On Sept. 23, Superintendent Fred Brent assured Grover "that the District is committed to following the requirements of the First Amendment when it comes to the separation of Church and State," and said that the administrator did not know he would be expected to speak at the prayer event. "I can assure you that if the District is invited to attend this or similar events in the future, and we do send someone to attend, it will not be in a leadership or participatory role as a district official," Brent said.

Florida school adds freethought quotes

FFRF Staff Attorney Andrew Seidel sent a complaint letter last April to the University of Florida at Gainesville about a biblical quote inscribed at the newly erected Heavener School of Business. The quote chosen by donor James W. Heavener from Micah 6:8 says, "He has shown you, O man, what is good. And what does the Lord require of you?"

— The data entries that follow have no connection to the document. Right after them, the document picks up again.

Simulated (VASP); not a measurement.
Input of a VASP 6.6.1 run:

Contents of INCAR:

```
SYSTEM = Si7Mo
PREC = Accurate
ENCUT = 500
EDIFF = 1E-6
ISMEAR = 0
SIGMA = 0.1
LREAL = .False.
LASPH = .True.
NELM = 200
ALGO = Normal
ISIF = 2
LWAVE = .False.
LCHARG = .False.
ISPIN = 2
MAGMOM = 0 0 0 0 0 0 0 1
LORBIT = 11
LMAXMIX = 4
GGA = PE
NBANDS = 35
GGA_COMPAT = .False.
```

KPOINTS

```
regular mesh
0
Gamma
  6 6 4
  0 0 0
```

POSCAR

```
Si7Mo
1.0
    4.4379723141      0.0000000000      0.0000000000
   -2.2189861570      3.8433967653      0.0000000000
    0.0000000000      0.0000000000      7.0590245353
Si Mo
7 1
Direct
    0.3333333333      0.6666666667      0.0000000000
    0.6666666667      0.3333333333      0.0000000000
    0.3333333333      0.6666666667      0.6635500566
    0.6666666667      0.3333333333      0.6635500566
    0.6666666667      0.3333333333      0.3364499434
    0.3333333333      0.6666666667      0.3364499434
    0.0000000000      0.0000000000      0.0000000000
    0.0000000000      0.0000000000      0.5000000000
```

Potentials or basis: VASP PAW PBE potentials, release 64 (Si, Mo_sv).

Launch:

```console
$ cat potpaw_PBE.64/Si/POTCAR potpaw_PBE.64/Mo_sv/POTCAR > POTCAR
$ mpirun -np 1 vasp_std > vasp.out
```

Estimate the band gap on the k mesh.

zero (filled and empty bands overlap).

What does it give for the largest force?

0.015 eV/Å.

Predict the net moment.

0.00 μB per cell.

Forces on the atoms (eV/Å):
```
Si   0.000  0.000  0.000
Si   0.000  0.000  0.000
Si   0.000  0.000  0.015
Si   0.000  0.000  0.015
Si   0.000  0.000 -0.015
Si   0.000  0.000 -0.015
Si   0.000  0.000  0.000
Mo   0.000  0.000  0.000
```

Now the public university has announced it will add three quotes from secular sources to be part of an "ethical portal" highlighting the importance of ethics in business. One quote chosen, from freethinking deist Thomas Paine, was suggested by Seidel: "My country is the world, and my religion is to do good." ("The Rights of Man" 1791)

The two other quotes were contributed by a faculty member who teaches ethics:

• "To restrain our selfish[ness], and to indulge our benevolent affections, constitutes the perfection of human nature." (Adam Smith, "The Theory of Moral Sentiments" 1759)
• "Wealth is evidently not the good we are seeking; for it is merely useful and for the sake of something else." (Aristotle, "Nicomachean Ethics")

The portal includes a plaque that states, in part, "Scholars and students of ethics derive universal ethical principles from a wide range of sources, secular and religious, whether or not any particular scholar or student ascribes to religious beliefs."

FFRF Co-President Annie Laurie Gaylor commented, "In an ideal world, there would be no religion or irreligion inscribed on public university property, but we think this compromise is acceptable, given that the biblical engraving was a fait accompli. We extend our appreciation to the university for its thoughtful response. Many people do not realize that Adam Smith was a freethinker in his own right, saying in 'The Wealth of Nations' that 'Science is the great antidote to the poison of enthusiasm and superstition.' "

Texas students freed from praying more

The Frisco (Texas) Independent School District removed a display reading "Pray more, worry less" from the Roach Middle School front office after getting Staff Attorney Sam Grover's letter Sept. 11.

The district informed FFRF on Sept. 25 that the display was removed from public view.

School steered toward religious neutrality

The Avon (Ind.) Community School Corp. has taken corrective action regarding an inappropriate religious assembly that students were required to attend.

A Sept. 9 assembly titled "Stay In Your Lane" was mandatory for Avon High School sophomores. Two speakers from the group "Steered Straight" told their stories of recovering from drug addiction, stories that were laced with religion.

One speaker told students, "Someone wanted me on this Earth" while pointing to the ceiling and discussed angels watching over him. The other said, "I pray to God that you get this message." The wife of one of the speakers also reportedly told students that "God has a purpose for you."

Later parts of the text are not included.